These stocks are not without risk - unlike their more diversified and financially more robust bigger rivals, small firms are usually less able to offset a slump in oil prices. But investors say the potential rewards look attractive. "I feel relatively confident that we have seen the bottom of the oil price. In such a scenario, high-beta (more volatile) plays like smaller oil explorers and service companies are the first to benefit," said Edmund Shing, global equity fund manager at BCS Asset Management.
"At these levels, they also become attractive M&A (takeover) targets as it may be cheaper for big companies to buy exploration firms than find new reserves. If oil prices gain, big players will become more confident, accumulate cash, cut capex and look for cheaper reserves." Oil rose above $60 a barrel on Friday for the first time this year, with prices up more than 30 percent from a multi-year low in mid-January. Shing said that in order to cut some risks, he was investing in firms having low debt and those which had hedged their future output. BCS recently bought Caza Oil & Gas, Bowleven, Soco International, Eagle Rock Energy Partners , Memorial Production Partners and Emerge Energy Services.
Shares in the firms, except Memorial, are up 6 to 34 percent in the first two weeks of this month on a recovery in oil, which has gained 12 percent in February. In contrast oil majors like BP, BG Group and Shell are up 7 percent this month. Thomson Reuters data shows smaller oil firms are cheaper. Memorial trades at 14 times its 12 month forward earnings, while firms like Bowleven have a negative price-to-earnings ratio, against 30 times for BG Group and 20 times for BP. The 12-month price-to-book ratio for smaller oil firms hovers between 0.2 to 0.6, against 1.1-1.6 for large players.
"Smaller oil companies were hit by a slump in crude oil prices in an indiscriminate manner, so for some that was an over-reaction. It does make sense at this juncture to start looking at them," said Chris Rowland, buy-side energy analyst at investment management company Ecofin. "We like those smaller oil-related names that are operating in cheaper oil basins and are well-hedged, and without pressing near-term debt repayments or covenant tests, which is leading us to look to buy selected US names at this stage."

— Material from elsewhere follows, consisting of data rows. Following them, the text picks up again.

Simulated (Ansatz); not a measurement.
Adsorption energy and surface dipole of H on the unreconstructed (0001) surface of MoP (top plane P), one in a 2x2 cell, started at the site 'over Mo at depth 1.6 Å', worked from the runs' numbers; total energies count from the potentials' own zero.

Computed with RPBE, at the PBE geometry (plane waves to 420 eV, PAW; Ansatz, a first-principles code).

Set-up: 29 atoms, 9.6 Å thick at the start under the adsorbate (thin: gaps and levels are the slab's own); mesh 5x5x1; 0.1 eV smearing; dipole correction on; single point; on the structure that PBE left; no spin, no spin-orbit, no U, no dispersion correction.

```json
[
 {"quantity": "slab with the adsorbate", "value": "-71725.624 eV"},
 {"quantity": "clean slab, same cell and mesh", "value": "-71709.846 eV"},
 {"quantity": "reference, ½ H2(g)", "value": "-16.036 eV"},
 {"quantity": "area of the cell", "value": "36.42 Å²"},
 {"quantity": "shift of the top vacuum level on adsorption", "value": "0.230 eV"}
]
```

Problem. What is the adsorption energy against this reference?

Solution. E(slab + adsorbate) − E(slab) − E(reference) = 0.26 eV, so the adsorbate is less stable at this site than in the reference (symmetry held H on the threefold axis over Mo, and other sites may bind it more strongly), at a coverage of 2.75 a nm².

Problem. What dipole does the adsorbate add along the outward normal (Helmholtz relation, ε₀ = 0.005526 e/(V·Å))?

Investment banks are also positive on some smaller oil firms, with Morgan Stanley recently raising its stance on Soco to "equal weight" from "underweight" and Exane BNP Paribas hiking its target price for the company. UBS, which has a "buy" rating for Memorial Production, has increased its target price for the stock to $18 from $15 the stock.
That is not to say that Big Oil is no longer attractive - after all, majors have fought to protect their dividends by cutting spending - but investors are looking at different ways to play a potential recovery. "We are still positive on the oil sector, but have become very selective," James Butterfill, global equity strategist at Coutts.